1660604510538 Cd0912 Programming

Picture Programming Packs a Punch

Dec. 10, 2009
Some Machines and Their Controls Seem Poised to Adopt Graphical Programming Apps in the Same Way Apple's iPhones and iTouches Do It

By Jim Montague, Executive Editor

If a picture is worth 1,000 words, then it also must be worth some lines of programming code. That's the logic—no pun intended—behind graphical or object-oriented programming as it's evolved and picked up new names in recent years.

Graphical programming's basic premise is that images can be used and reused to represent functions that previously employed only text-based code. However, since these image-enabled programming methods gained acceptance and went mainstream, many users are deploying them in increasingly varied ways.

Some industrial machine automation and controls systems even seem poised to adopt graphical programming apps in the same way that Apple's iPhones and iTouches do it.  

"Graphical programming continues the natural paradigm of engineers using representations of their thought processes to approach and solve problems," says Jeff Phillips, National Instruments' (www.ni.com) LabView product marketing manager. "In the past, this meant boxes and arrows on a flowchart, and this has evolved into better representations on-screen. Graphical programming lines up better with how engineers' minds work. In the past five years, we've seen the emergence of parallelism, in which multi-core and multi-threading increase processing power."

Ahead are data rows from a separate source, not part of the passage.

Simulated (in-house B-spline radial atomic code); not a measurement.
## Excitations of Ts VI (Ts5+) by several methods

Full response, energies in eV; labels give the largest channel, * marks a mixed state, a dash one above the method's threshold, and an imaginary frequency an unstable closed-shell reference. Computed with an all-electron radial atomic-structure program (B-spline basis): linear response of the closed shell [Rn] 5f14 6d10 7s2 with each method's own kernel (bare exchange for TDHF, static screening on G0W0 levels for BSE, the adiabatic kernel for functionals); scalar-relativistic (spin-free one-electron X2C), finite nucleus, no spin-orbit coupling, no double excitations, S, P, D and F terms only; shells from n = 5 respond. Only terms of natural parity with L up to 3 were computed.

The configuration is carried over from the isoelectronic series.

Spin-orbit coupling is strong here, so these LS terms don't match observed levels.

Phillips says graphical programming also has been aided by better memory handling, which improves how compilers read graphical programs. "These improved data flows also improve graphical programming's ability to represent state-based modeling applications," he says.

In the future, Phillips predicts that the formerly separate buckets of graphical programming and CAD/CAM for HMIs will flow together. One effort already underway is called "hardware in the loop (HIL)," and it reportedly lets designers take their physical designs and use PC-based hardware to, for example, graphically simulate and test an engine's entire dynamics in software.

"Not only is there much less typing with graphical and flowchart programming, but everyone from regular guys to Ph.Ds can grasp it and use its condition and action blocks with a few minutes of training," adds Ben Orchard, applications engineer at Opto 22 (www.opto22.com). "Lately, many more powerful commands are available, such as our PAC Control 8.5's Communications Handle, which users can program visually in a flowchart and then order their controllers to go out, pull down Web pages in devices and sift them for the parameters those controllers need to run."

Dan DeYoung, marketing manager for Rockwell Automation's (www.rockwellautomation.com) controller software division, says users want to decompose computer logic and break it into modular pieces for different applications, so they can interact with other functions and equipment. "Our RS Logix 5000 software decomposes logic via tasks, programs and routines that are linked to different phases of their machines and can monitor those phases," he says. "We also see the evolution of off-the-shelf library functions such as RS Logix Architect, which can house the objects, functions and instructions that users employ, so they can create functional instructions without moving code."

Besides software libraries, DeYoung reports that users can post and share sample programs and applications on Rockwell Automation's website. These include simple applications that enable instruments to handle daylight-savings-time changes in their controllers or enable an HMI to access objects in a controller.

"One of our customers was building nine high-speed packaging machines and had separate teams each doing their own homing routines for their servos," explains DeYoung. "They each had different tasks in different places, and so their code was inconsistent. We helped encapsulate their code in one library object. This let them drag it to their applications and tweak it as needed." The result, says DeYoung, was more consistent with less effort.

"In the future, instead of having graphical programs that can be dragged from a library to machines, we'll have software that's more system-to-system and automatically can populate all the projects in an application at once," predicts DeYoung.